Save output image of CNN model

Hi, I made a CNN model for edge detection task. It worked fine and I can see good results through the Feature maps. the problem is I’m using 4 filters in each convolutional layer, so the output is going to be an image with 4 channels but I need the image to be saved as a 3 channels to work with it later, here an example of the code I used:

#Feed image to model:
output = model(my_img) #input size (1, 3, 224, 224)    
#convert output tensor to numpy
fimg = output.detach().cpu().numpy()   
#get rid of the single batch dimension 
fimg = fimg.squeeze(0)
#swap axes to (13, 13, 4)
fimg = fimg.transpose(1, 2, 0)

it’s gonna be saved as (13,13,4) but I need it as (13, 13, 3). If anyone could help it would be appreciated.

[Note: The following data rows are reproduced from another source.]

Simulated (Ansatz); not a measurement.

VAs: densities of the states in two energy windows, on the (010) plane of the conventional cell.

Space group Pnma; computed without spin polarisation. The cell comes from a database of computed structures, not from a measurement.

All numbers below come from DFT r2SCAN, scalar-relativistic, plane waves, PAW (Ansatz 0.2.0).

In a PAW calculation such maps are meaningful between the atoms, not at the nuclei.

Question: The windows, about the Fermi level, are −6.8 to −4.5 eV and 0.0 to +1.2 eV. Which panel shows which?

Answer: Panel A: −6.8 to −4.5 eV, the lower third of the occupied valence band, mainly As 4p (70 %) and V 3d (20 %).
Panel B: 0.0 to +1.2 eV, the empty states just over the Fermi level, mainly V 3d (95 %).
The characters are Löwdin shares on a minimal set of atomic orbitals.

I’m not well versed in CNN models for edge detection, but perhaps you could look at deconvolution layers using torch.nn.ConvTranspose2d?
Note, technically it’s not a deconvolution operation, but it can be used when you want to ‘decode’ after ‘encoding’, and so could be useful for your image-to-image task.

https://pytorch.org/docs/stable/generated/torch.nn.ConvTranspose2d.html

I don’t quite understand your question. Do you need the 4th channel later on? Or do you want to combine it with rest of the channels before saving it?
If not, just use the first 3 channels and plot them. You can also save the 4th channel as a greyscale image separately.

@Sanjan_Das ok I will try to make it work, but is it possible to add a ConvTranspose2d layer in a CNN model ? if you can provide an example so I can better understand sir

@Shima_Shahfar yes I want to combine the 4th channel with the rest so the final image will have 3 channels

@Fahd_Jerbi have a look at U-Nets that are popular for image segmentation tasks. They make use of an ‘encoder’ half and a ‘decoder’ half that allows you to have model outputs the same size as your input.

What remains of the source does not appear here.